A Deputy Police Chief was confronted with someone who had kidnapped a young boy and buried him somewhere.  Hours of legal interrogation failed to extract the location of his victim.  When the kidnapper was threatened with torture, he gave up the information in a matter of seconds.

How many such cases are there?  I don't think anyone has counted them.  Given that torturing suspects in police custody is illegal in the Western world, I suspect there's a tendency not to report them when they occur.

But another question might well be, "How many do there *need* to be?"  If only one such case arises per year, or per decade, is that small enough to justify taking these techniques off the table altogether?  (Do you want to be the person explaining why we allowed some number of deaths rather than inflict some pain on a criminal / terrorist?  I mentioned "belief" earlier.  Even if it were solidly established through double-blind, placebo controlled studies that torture never works, what will it take to convince the families of victims of this fact?)

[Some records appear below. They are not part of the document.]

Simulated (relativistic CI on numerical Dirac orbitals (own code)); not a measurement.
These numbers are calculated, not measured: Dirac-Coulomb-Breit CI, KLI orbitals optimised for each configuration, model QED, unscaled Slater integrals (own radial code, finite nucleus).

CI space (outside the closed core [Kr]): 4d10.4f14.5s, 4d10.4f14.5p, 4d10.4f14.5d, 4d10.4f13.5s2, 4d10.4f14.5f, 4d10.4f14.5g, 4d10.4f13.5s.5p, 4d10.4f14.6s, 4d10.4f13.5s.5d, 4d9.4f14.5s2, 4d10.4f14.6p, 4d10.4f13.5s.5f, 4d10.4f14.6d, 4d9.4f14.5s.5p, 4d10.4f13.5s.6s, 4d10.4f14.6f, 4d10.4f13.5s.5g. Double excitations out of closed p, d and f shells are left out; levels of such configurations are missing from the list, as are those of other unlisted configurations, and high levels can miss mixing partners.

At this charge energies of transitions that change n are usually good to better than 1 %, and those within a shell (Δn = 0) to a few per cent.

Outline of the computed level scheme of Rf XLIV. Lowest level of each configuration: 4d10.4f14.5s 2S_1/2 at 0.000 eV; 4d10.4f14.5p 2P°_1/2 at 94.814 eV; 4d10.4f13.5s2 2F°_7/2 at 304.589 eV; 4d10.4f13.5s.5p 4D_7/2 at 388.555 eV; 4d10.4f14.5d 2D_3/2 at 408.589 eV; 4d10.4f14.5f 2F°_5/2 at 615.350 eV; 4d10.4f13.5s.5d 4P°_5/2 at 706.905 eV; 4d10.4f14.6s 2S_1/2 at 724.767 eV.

I think, rather than deny that such cases occur, or declare the number so low as to be insignificant, I'd rather see people trained in discerning when such cases have arisen, and some sort of policy set forth so amateurs aren't tempted to improvise with whatever tools they have at hand.  If, after such training and guidelines have been put in place, a "ticking time-bomb" scenario never arises, then great! 

But my philosophy is that I'd rather have a tool and not need it, than the other way around.